The actual drawbacks for users are minimal too:
 - systemd pulls it in anyway
 - apt will pull it in on the remaining systems

I don't quite see the appeal of OpenSSL as a dependency for apt either. I have 2 Gbps Internet at home, and a laptop I bought in 2012, and apt is never CPU bound. I could see the benefit of gzip offloading into the kernel crypto engine, that would be noticeable to me and at least two other people.

We already have two other such libraries in the quasi-essential set: libcrypt, and the Linux kernel.

libcrypt:
 + already in the quasi-essential set (no extra space)
 - still slow

kernel:
 + No extra space needed
 + Support for offload engines that use privileged access
 - Invisible dependency

OpenSSL:
 + Handwritten optimized assembler functions for a set of architectures
 - Horrible code

The optimized assembler function brings a massive speedup on amd64, which is what triggered this thread. The ARM NEON assembler code gives a moderate speedup for hashing compared to autovectorized generic code, but in general vector units are the wrong tool for cryptographic hashes, so I'm not surprised it isn't an order of magnitude.

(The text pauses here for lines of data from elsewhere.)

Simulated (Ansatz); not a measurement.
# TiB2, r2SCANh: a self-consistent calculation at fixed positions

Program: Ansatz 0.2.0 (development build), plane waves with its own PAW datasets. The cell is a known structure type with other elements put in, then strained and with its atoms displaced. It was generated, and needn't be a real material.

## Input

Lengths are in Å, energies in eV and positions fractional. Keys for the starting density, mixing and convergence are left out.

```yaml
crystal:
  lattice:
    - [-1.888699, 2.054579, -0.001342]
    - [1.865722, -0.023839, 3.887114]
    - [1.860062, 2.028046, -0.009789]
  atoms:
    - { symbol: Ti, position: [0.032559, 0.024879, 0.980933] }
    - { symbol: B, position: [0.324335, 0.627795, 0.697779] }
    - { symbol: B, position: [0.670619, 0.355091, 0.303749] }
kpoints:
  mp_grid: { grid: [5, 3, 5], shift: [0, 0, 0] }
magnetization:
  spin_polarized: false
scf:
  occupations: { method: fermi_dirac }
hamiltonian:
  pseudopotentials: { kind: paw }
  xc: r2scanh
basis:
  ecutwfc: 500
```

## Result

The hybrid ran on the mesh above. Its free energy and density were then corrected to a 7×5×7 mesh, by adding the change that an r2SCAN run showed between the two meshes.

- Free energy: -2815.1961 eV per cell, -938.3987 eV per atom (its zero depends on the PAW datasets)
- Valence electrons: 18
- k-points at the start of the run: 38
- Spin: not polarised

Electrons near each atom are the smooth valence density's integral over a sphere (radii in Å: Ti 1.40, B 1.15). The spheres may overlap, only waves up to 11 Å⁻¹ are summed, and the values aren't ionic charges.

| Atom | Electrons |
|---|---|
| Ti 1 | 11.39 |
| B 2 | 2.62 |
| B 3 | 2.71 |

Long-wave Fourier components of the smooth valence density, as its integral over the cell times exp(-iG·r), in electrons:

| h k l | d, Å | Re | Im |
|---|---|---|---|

Over time, when these libraries add support for cryptography
acceleration instructions for more architectures, all programs will
benefit from it.

Yes, but crypto acceleration in instruction form is difficult to implement in RISC architectures -- which is why these usually have separate DMA capable devices, and work queues managed in the kernel.

I would expect that many rich ARM SoCs for phones, laptops and servers
already have something and that openssl supports it already. What
device did you run your benchmark on?

I used a Zynq SoC, and just tested a random file I had that fit into memory, running sha256sum and kcapi-dgst -c sha256 five times each. OpenSSL is a bit faster (going from 1 minute to 45 seconds), but in a real world application I'd give this an offload engine on the FPGA side if it was a hot path, and ignore it if it was not.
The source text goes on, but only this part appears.